ICE used data from immigrants' ankle monitors to raid seven food processing plants in Mississippi, raising concerns about privacy and immigrants’ rights.
A migrant puts down her son while wearing an ankle monitor outside a family member's home
A migrant puts down her son while wearing an ankle monitor in Bakersfield, California, on Dec. 17, 2018.Jenna Schoenefeld / The Washington Post/Getty Images

Federal immigration authorities were able to track an undocumented Guatemalan woman from the time she left her home in the morning and headed to work at a food processing plant in Mississippi, to the time she left work roughly 10 hours later.

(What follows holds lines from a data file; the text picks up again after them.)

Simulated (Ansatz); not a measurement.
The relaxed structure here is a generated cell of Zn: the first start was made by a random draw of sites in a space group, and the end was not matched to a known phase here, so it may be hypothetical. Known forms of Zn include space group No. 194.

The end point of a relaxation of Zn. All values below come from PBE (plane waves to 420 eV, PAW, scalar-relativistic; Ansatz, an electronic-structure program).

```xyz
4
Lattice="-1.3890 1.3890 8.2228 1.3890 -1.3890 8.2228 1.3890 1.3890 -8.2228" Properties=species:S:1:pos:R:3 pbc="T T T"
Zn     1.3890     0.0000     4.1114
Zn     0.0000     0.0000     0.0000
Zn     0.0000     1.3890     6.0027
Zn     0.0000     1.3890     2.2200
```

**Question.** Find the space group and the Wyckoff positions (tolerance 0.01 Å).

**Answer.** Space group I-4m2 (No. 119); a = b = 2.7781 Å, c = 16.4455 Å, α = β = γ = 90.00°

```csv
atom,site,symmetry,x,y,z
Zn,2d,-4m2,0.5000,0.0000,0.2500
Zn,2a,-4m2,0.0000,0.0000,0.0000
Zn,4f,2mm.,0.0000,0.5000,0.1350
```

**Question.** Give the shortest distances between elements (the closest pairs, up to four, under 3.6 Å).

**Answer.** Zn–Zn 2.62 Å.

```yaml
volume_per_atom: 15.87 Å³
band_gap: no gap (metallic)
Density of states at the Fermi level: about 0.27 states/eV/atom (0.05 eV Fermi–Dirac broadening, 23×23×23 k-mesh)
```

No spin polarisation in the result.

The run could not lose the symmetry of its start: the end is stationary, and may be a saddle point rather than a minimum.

They were able to do so because the woman had received an ankle monitor upon being released from ICE detention, and Immigration and Customs Enforcement officials used data gleaned from her monitor to target raids this month on her plant and six others that led to the arrests of nearly 700 people.

Unsealed search warrants from the raid reveal that immigration authorities have tracked such GPS data from dozens of undocumented immigrants with ankle monitors.

Lawyers and immigration advocates told NBC News they had not previously heard of ICE employing this tactic, which they called “troubling” and said raised concerns about immigrants’ rights.

“It’s troubling to us that people who are released are being tracked for reasons that have nothing to do with whether they’re likely to appear for their court cases or abscond,” said Judy Rabinovitz, deputy director of the American Civil Liberties Union’s Immigrants' Rights Project.

The search warrants for the food processing plants in Mississippi said undocumented immigrants previously released from ICE detention facilities on electronic monitoring were found at plants operated by all five of the companies targeted in the operation. ICE targeted seven facilities operated by A&B, Koch Foods, Peco Foods, PH Food and Pearl River Foods.

“I think it raises questions about whether this is a proper use of the ankle monitors because taken to its extreme it means they can be monitoring every place this person goes, every person they meet with, and that raises various privacy concerns,” Rabinovitz said.

Michelle Lapointe, senior supervising attorney with the Southern Poverty Law Center, said she questioned whether undocumented immigrants were being told "about the uses to which monitors can be put toward before someone agrees to that as a condition to their release."

"I would want to know if all of this is disclosed to people, particularly if it's going to be used as evidence against those people in a criminal proceeding down the road," she said.

ICE Spokesman Bryan Cox said in an email to NBC News that “no one is required to wear an ankle monitor; however, when a custody determination is made based on the totality of the circumstances in any specific case, GPS monitoring may be required as a condition of release from custody.”

“Persons released from ICE custody subject to electronic monitoring are, in fact, subject to electronic monitoring,” he said.

ICE Acting Director Matthew Albence said in a statement this week that worksite enforcement operations involve “complex criminal investigations of both employers and employees.”

He said those who “oppose” such investigations were “siding with unscrupulous businesses.”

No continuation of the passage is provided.